Pad Thai is one of the dishes available at Thai Spice. The menu at the year-old restaurant includes other familiar Thai offerings such as green chicken curry.


Pad Thai is one of the dishes available at Thai Spice. The menu at the year-old restaurant includes other familiar Thai offerings such as green chicken curry.

By Laura Reiley

Times Food Critic


My friend is convinced that you can tell if a Thai restaurant is going to be good by whether or not the proprietors proudly display a portrait of the royal family, the presence of the royal family a sure sign of quality. This same friend has a lot of other more farfetched theories, but for me this one has often held true. His Majesty King Bhumibol Adulyadej came to the throne in 1946. Deeply loved, he is the longest reigning monarch in the world.
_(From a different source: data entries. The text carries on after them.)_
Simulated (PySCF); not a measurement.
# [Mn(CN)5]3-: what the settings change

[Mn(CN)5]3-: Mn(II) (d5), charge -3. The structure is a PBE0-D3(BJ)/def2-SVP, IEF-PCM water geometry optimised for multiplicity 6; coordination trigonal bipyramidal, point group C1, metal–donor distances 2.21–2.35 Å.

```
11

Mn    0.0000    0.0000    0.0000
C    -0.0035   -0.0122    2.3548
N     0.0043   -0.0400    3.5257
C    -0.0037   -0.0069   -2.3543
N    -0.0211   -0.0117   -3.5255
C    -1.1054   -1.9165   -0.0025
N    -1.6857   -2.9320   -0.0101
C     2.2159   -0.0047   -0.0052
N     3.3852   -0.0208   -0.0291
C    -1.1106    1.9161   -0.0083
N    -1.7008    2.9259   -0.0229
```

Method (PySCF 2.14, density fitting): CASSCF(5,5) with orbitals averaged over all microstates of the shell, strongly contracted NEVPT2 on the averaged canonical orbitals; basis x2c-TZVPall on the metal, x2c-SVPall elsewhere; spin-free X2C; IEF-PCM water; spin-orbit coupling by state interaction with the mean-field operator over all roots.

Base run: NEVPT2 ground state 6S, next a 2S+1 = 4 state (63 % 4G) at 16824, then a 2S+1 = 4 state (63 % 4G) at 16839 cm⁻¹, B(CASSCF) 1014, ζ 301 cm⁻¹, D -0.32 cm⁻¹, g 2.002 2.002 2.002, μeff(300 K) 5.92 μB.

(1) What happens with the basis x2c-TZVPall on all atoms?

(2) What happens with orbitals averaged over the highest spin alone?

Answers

He's nowhere I saw at the year-old Thai Spice. The theory is shot because Thai Spice is a fabulous find. Owner Supattra Head and staff possess a dazzling use of bright chilies, cool basil and luscious coconut milk. The menu is not surprising, not filled with exotica. It is largely composed of the familiar pad Thai, green chicken curry and the like.

But here's a tip: The kitchen likes things hot, but it's a deep, nuanced kind of spiciness that builds slowly and is mellowed by herbs and peanuts and tiny salted shrimp.

Think "medium spice" when you approach the tom yum soup ($3.95 cup), a little cup filled with pink-tinged clear broth, button mushrooms, and your choice of chicken or veggies. Twigs of lemongrass, hunks of galangal and sly chili sauce infuse the sweet-sourness. Yum beef and larb gai (both $6.95) are delicious salads, packed with lettuce, cukes and red onion with a fish-sauce pow, the latter (ground chicken) sporting a neat crunchy texture imparted by rice powder.

Curries can be made with your choice of chicken, pork, veggies or tofu ($8.95), beef, shrimp or squid ($9.95), scallops or seafood combo ($15.95) — ask which one makes the most sense with a particular sauce. I liked the richer panang best. It's sweeter and creamier than the others, but with good heat and chopped peanuts in the reddish sauce.

Don't stop at the curries, though, because the menu continues with a long list of more exotic dishes, many of them worth note (but significantly more expensive). Whole fresh red snapper ($21.95-$24.95) comes two ways, either topped with sweet-burn chili sauce (delicious) or busier with cucumbers, cashews and pineapple.

Most dishes make great leftovers at home the next day. Good to know since dessert is a must. Perhaps one of the world's perfect foods: a disc of sticky rice, topped with a drizzle of faintly jasmine-scented coconut milk and surrounded by fans of heady-ripe mango. King Bhumibol Adulyadej may not be smiling down from the wall, but if there's any justice, Thai Spice will have a similarly long run.

Laura Reiley can be reached at or (727) 892-2293. Her blog, the Mouth of Tampa Bay, can be found at Reiley dines anonymously and unannounced. The Times pays all expenses. Advertising has nothing to do with selection for review or the assessment.


Thai Spice

2475B McMullen-Booth Road, Clearwater, (727) 791-7050

Cuisine: Thai

Hours: 11:30 a.m. to 3 p.m. Monday to Friday, 5 to 10 p.m. Monday to Saturday, 5 to 9 p.m. Sunday

Details: Visa, MC, Discover; reservations accepted; beer and wine

Prices: $6.95-$24.95

Rating out of four stars:

Food: ★★★

Service: ★★★

Atmosphere: ★★★

Overall: ★★★

Coming Wednesday in Taste: We revisit Bern's, Tampa's most hallowed steak house.

Thai Spice has the right mix of flavors 07/16/08 [Last modified: Monday, July 21, 2008 5:17pm]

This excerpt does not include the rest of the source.